However, when it gets to social sciences, the truth game gets a little more divided between regularity and validity: regular patterns across large scale phenomena, and close in-depth understanding of the particular. Again, it is not just talk - because it is researched. Now choices and methods of research are not neutral and not value free: but they are still research, limited as they are. This, by the way, is also the response to postmodern Radical Orthodoxy, which tries to label sociology as secular theology. It isn't, because it comes down to research: either in depth or across patterns. Radical Orthodoxy in comparison is but a puff of conservative wind.
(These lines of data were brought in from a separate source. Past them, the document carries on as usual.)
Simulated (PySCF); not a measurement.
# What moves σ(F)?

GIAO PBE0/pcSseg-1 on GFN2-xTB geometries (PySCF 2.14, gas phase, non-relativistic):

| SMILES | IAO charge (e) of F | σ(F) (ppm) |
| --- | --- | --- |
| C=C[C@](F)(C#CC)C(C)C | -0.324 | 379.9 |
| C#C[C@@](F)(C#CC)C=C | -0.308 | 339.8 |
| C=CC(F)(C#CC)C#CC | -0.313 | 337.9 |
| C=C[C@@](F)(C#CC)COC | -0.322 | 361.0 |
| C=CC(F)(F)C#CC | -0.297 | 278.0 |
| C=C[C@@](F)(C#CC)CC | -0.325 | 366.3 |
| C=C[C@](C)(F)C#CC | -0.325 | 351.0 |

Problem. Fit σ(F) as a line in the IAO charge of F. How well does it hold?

It's when we get to the arts and religion that it becomes impossible to have an objective, universal view that can supersede a subjective individual view. Sometimes what seems to be objective is just a raid on another discipline for support - theology drawing on social sciences, for example. No harm in that, but theology didn't do it: it only reflects upon it afterwards.

Now history is a problem here, associated as it is with the arts. History does try to be careful, but in the end even trying to keep to empirical primary documents leaves too much out about who writes what and why: power structures, meaning ambiguities and narratives going on in the background. Still the disciplining is important, and why history and say the New Testament are not the same. Yes the New Testament in some lost pure and split apart forms are primary documents of Early Churches and their thinking, but that's all these documents are, and they remain lost to the past (as history).

So, in other words, whilst all these forms of meaning and truth-pursuits are language games, some language games are more realist than others. The least realist are religion and art; they are cultural products layered upon layers.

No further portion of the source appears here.